Reply to Frank: The idea is that if the lender doesn't meet the condition (providing the release), but they negotiate the payoff check, you would have an action against the lender to compel the release or recover the amount of the payoff. You're right, this is no defense to a claim--just a possible way for us to handle the claim with minimal loss. And, yes, if a lender complies by holding the check whilst preparing and mailing a release, they'd probably want more interest--which First American would be asked to pay. I'm betting they wouldn't hold up depositing the check--but read on....

And which Goldome case are you referring to? I remember the name but not the issues.

Next, Sandi Cole (Maricopa County, AZ) writes:

My name is Sandi Cole. I am the Manager of the Reconveyance Tracking Department in Maricopa County, Arizona. I was forwarded your E-Mail regarding "To Come / Equity Lines of Credit.

I too have experienced some similar situations with Lines of Credit.

We would send out the Notice of Intent of Release, the lender would call me and tell me that they never received the Termination Letter signed by the customer to close the credit line. I now require the SIGNED Termination Letter to be included with the Recon Tracking order. If it is not included the order goes back to the branch. This seems to be working. This pratice has made the situation better.

Feel free to contact me if you have any questions!

Chuck Woods (Albuquerque) writes:

We have experienced situations where subsequent to a payoff on a "line of credit" mortgage, the borrowers have drawn additional funds. After the first experience (which cost us) we instituted a procedure that included in the payoff are instructions to the lender to immediately close the line of credit account secured by said mortgage and issue a release of the mortgage and forward the executed Release of Mortgage to us. Also included on the payoff letter is an acknowledgement and acceptance by Borrower that reads "We request that our line of credit account be closed and the mortgage be released in full. We understand that closing the line of credit account could mean that any checks drawn on the account may be returned unprocessed." Since that time we did have a situation where the lender failed to close the account and advanced additional funds, we persuaded the lender to issue a release after they reviewed our payoff letter containing this verbiage. I imagine most of our offices are (or should be) using some variation of this form for credit line payoffs.

Jim Dondero (Grand Rapids, MI) writes:

Both the check endorsement and "trust" cover letter are excellent ideas, but even stronger might be the BORROWER(S)' unequivocal written instruction to the lender to terminate the account and record a discharge of the mortgage.

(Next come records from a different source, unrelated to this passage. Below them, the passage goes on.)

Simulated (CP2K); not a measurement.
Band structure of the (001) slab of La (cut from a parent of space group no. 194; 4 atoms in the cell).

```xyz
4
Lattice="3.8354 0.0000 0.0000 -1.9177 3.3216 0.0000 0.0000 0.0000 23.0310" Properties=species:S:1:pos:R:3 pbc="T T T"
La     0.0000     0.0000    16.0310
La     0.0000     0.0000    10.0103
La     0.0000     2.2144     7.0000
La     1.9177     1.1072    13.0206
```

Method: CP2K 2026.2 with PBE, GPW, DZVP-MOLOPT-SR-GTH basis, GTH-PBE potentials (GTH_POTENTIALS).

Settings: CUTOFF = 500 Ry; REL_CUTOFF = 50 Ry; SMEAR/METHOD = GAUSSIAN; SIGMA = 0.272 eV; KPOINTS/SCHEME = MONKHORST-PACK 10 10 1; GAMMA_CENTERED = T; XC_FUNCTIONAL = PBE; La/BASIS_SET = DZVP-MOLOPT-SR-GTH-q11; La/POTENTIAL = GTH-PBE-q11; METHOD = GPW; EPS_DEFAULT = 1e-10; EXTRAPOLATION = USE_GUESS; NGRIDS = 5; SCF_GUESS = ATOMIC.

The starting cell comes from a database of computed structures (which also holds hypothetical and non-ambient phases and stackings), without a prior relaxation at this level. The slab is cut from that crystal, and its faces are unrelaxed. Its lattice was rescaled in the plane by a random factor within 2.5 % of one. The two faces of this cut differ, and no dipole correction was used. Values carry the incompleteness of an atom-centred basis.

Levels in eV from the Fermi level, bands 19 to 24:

While equity-line payoffs are MOST problematic, consider the case where a large national first-lien lender (repeatedly) rejects what they claim to be an insufficient tender because its payoff department in one state is unaware that its foreclosure department in another state had incurred legal expenses in connection with the commencement of foreclosure proceedings, which it now insists be added to the payoff amount. In fact the lender, always sensitive to the plight of settlement agents, would not agree to adjourn the foreclosure sale! I opted to let the sale occur and then redeemed the Sheriff's Deed, because the STATUTORY fees and costs allowed on redemption were considerably less than the ACTUAL attorney fees that the lender was demanding.

When all is said and done, the only way to be CERTAIN that a release will be forthcoming is to require it be delivered in escrow to the settlement agent in advance. Ha! -- Those days are LONG gone with the wind!

Debbie Asero (Fairfax, VA) writes:

This is without a doubt a national problem. In the Mid Atlantic region we experience numerous claims from unreleased equity line accounts. Sometimes it's agent negligence, sometimes pure fraud on the part of the owner/borrower/seller; most times, it's the greed of the lender who wants to "keep its client". This has been an topic in our Regional Newsletter and at every seminar the Mid Atlantic region has sponsored in the past four years. Continuing to educate our staff and agents/attorneys is a necessity. Getting to the root of the problem, the lender, is also a necessity. How is that done tactfully and without losing our larger lender clients? One solution: preach the necessity of an actual "affidavit" to close the account and forward the release to the named settlement/closing entity. From personal experience, it has worked fairly well, but, nothing is fool proof.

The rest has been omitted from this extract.